Thursday, July 24, 2014

Preach My Gospel take 1

So I just got done talking to Colleen about some of my apprehension about going back to school. I'm going to be honest, that I have a lot. I think that makes me more anxious than moving to London. I haven't even found housing yet. I haven't even made my flight.

One of my concerns was about writing. Besides random spurts now and again, I haven't written anything in any kind of seriousness/school setting in quite some time. She suggested that I just write.. Just to get used to it again. Then when I start school in September, it won't be as foreign. Hence this current post.

One of the sister missionaries challenged me before I left to study Preach My Gospel (the missionary handbook) and I've really been enjoying it. Obviously there is a lot in there specifically directed to the missionaries but I felt like, as many things in the gospel, that there was a lot directed at me and what I can do as a member missionary.

But there were a few things that stuck out to me today. First was a reading in Doctrine and Covenants 20: 5-16. (vs 5, specifically) 
After repenting 
After humbling himself sincerely
through faith =
God ministered unto him. 
(7) " And gave him commandments which inspired him. " 

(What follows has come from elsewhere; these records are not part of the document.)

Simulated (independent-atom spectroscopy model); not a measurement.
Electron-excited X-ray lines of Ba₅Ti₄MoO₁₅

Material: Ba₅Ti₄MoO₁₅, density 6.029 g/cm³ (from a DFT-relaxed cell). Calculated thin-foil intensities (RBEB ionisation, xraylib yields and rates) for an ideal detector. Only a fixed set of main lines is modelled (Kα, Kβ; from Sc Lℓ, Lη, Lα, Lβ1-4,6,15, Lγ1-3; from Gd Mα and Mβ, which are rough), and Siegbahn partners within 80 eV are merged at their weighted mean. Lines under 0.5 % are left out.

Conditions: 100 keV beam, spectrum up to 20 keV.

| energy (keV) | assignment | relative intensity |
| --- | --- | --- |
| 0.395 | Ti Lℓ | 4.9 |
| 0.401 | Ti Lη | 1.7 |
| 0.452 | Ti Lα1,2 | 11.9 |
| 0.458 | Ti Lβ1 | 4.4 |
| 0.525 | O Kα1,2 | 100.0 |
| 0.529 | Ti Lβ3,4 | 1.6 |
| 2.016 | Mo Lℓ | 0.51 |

I am a list maker. I like having guidelines to follow especially when I know the result that may come.
Here is what I need to do to: 
be happier
to return to God
to be with my family again. 
These are cut and dry kind of things. And throughout my life, whether while reading my scriptures, listening to prophets or leaders, I know how to have these things. I know what I need to do.. so why is it that things get in the way. Small distractions. Sometimes important things but not necessary things. I am reminded every  time I go to sacrament meeting. Every time I go to the temple.
I know what to do. 
It's just a matter of doing them.

Another thing impressed me in 2 Nephi 29: 11
"For I command all men, both in the east and in the west, and in the north, and in the south, and in the islands of the sea, that they shall write the words which I speak unto them; for out of the books which shall be written I will judge the world, every man according to their works, according to that which is written."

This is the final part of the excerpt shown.